15 January, 2016 - 09:23

LEARNING OBJECTIVES

After you have read this section, you should be able to answer the following questions:

What factors underlie the demand for housing?

What factors underlie the supply of housing?

What determines the amount of housing traded and the price of housing?

The first two articles we quoted from made it clear that the housing market was heavily affected by the financial crisis. More than that, it was where the crisis began—and so it is where we begin our story.

We start with the market for new homes, which are part of real gross domestic product (real GDP). (The buying and selling of existing homes is not counted in GDP.) New homes are supplied by construction firms and demanded by families wishing to live in a new home. New homes are also bought by speculators who purchase houses in the hope that they can resell them for a higher price in the future.

Toolkit: Section 16.6 "Supply and Demand"

Supply and demand is a framework we use to explain and predict the equilibrium price and quantity of a good. A point on the market supply curve shows the quantity that suppliers are willing to sell for a given price. A point on the market demand curve shows the quantity that demanders are willing to buy for a given price. The intersection of supply and demand determines the equilibrium price and quantity that will prevail in the market.

The toolkit contains a presentation of supply and demand that you can use for reference purposes in this and the following chapters.

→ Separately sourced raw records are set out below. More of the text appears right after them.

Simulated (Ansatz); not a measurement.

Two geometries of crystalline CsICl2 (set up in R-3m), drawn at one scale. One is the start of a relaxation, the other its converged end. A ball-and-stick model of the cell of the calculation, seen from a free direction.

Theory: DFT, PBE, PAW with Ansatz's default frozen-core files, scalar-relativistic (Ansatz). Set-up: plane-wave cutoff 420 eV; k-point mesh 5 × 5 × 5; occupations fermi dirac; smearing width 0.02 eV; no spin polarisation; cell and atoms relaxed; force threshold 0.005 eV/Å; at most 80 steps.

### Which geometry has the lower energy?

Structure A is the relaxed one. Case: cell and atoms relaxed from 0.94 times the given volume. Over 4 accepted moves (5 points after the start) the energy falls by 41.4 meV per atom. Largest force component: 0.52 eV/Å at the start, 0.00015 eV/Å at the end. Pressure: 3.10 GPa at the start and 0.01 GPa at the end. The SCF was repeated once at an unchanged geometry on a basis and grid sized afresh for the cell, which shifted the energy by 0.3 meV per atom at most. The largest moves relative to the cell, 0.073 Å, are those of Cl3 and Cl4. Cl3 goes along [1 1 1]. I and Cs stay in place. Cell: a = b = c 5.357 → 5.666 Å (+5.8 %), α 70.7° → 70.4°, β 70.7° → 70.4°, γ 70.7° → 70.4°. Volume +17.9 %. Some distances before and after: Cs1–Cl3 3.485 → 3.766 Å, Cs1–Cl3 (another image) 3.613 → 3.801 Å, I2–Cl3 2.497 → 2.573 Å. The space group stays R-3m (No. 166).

The supply-and-demand framework applies to the case that economists call acompetitive market. A market is said to be competitive, or, more precisely, to exhibit perfect competition, under two conditions:

  1. There are many buyers and many sellers, all of whom are small relative to the market.
  2. The goods that sellers produce are perfect substitutes.

In a competitive market, buyers and sellers take the price as given; they think their actions have no effect on the price in the market.